Skip to content

wangthomas/bloomfield

Repository files navigation

bloomfield

A scalable bloom filter service in Golang.

Build Status

Docker Image

docker pull wangthomas/bloomfield

Features

  1. Designed for microservice systems.
  2. Scalable bloom filters.
  3. Client-side hashing
  4. Grpc interface.

Start command

./bloomfield -config_file=config.toml

Defalut configuration would be used without a configuration file.

Test Client

A test client is inside tools/testclient. It's using the gobloomfield as the go client. In examples below it assumes bloomfield is running locally on port 8679.

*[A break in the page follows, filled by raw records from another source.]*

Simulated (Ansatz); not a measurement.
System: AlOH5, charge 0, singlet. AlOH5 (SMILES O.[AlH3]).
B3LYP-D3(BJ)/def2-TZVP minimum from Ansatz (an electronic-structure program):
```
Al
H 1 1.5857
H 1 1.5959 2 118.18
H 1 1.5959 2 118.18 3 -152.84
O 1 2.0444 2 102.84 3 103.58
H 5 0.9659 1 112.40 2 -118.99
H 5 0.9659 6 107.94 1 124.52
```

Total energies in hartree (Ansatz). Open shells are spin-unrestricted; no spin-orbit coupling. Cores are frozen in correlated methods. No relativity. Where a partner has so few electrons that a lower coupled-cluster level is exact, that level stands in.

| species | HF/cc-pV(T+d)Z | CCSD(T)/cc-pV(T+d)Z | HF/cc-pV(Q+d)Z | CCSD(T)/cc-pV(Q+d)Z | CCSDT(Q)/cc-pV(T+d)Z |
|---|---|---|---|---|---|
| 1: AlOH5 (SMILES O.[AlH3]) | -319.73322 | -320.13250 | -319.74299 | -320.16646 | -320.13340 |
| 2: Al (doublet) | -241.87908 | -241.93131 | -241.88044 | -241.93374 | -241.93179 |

Create a bloom filter "testfilter"

./testclient --hostname=localhost:8679 --create testfilter

Add keys to "testfilter"

The return is a boolean slice. Each boolean means if the corresponding key was in the filter or not. If it's first time adding this key the return should be false.

./testclient --hostname=localhost:8679 --add testfilter key1 key2 key3

Check keys in "testfilter"

./testclient --hostname=localhost:8679 --has testfilter key1 key2 key3 key4 key5

Remove the bloom filter "testfilter"

./testclient --hostname=localhost:8679 --drop testfilter

Clients

Go - gobloomfield

Why client-side hashing

A traditional bloom filter service would accept a key as a string and perform hashing using multiple hash functions.

Bloomfield is using client-side hashing -- hashing(partial) is done on the client side.

Benefits of client-side hashing

  1. Avoid overloading.

In a microservice system there are multiple bloomfield clients. Client-side hashing distrubutes the hashing workload accross multiple entities instead of overloading bloomfield server.

  1. Reduce network payload.

As a string, a key would be arbitrarily long. Client-side hashing deterministically converts a key into two uint64 numbers. In most cases it reduces the netwrok payload dramatically and makes the payload size consistent.

(This effect could be amplified if any messaging system is used in the middle. For example Kafka stores the messages for backing up. Reducing the playload size would reduce the Kafka storage's footprint.)

  1. Security.

The original keys are encrypted inside the network payload.

References

http://haslab.uminho.pt/cbm/files/dbloom.pdf